The second half of the concert began with the orchestra playing a medley of Burt Bacharach songs, which included “What the World Needs Now is Love,” “Do You Know the Way to Santa Fe,” “What’s New Pussycat?” and others.
As it turned out, Act 2 of the concert far surpassed Act 1 due to two songs Glover reprised from her role in “Memphis.” Turning her back to the audience prior to singing the rollicking “Ain’t Nothing But a Kiss,” she then swung around to reveal her transformation into a blues singer in a 1950s Memphis rock ‘n’ roll bar. It was followed by the heart wrenching “Colored Woman,” in which her character, Felicia, laments the impact of racism on herself and women like her. As mentioned earlier, it was at this point in the concert that Glover more than established what a rare talent she is, and why Reinke had said as much during his introduction.

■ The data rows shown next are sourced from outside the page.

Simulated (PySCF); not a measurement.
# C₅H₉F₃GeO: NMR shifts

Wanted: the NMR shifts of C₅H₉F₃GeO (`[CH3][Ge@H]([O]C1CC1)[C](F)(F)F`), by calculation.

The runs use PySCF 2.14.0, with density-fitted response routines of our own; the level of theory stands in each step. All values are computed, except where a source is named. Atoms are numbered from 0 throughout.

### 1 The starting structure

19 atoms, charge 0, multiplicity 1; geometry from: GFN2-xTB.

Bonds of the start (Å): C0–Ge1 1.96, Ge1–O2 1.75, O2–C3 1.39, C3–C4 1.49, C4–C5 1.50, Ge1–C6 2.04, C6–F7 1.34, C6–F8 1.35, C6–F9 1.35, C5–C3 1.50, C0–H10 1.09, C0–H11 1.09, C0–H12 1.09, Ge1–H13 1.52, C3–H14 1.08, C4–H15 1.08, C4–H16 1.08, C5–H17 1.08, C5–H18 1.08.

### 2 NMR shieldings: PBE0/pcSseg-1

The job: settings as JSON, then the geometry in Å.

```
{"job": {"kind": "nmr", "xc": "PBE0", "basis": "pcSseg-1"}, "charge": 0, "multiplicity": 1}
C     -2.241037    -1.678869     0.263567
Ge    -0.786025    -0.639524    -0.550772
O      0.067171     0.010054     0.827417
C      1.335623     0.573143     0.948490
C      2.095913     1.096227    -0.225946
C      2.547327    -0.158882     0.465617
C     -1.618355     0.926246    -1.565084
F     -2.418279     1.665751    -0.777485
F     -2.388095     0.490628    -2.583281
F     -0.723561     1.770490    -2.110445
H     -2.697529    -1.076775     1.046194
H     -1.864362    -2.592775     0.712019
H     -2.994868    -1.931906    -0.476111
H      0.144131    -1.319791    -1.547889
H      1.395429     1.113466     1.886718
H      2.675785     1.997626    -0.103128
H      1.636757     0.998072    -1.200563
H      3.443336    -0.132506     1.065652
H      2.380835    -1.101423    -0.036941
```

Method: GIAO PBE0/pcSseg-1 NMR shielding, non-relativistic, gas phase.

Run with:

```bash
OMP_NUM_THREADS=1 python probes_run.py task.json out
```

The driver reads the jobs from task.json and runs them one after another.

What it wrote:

“Mad Men Suite,” composed by David Carbonara, was also a highlight of the concert. It was a medley of music, performed by the ISO, from “Mad Men” episodes written by Carbonara for the AMC hit television show set in the 1960s.
The concert concluded with Glover and Bohmer singing duets of Anthony Newley’s “What Kind of Fool Am I?” and “Love Will Keep Us Together,” by Neil Sedaka and Howard Greenfield. As an encore, the ISO accompanied the two singers in Henry Mancini’s “Moon River.”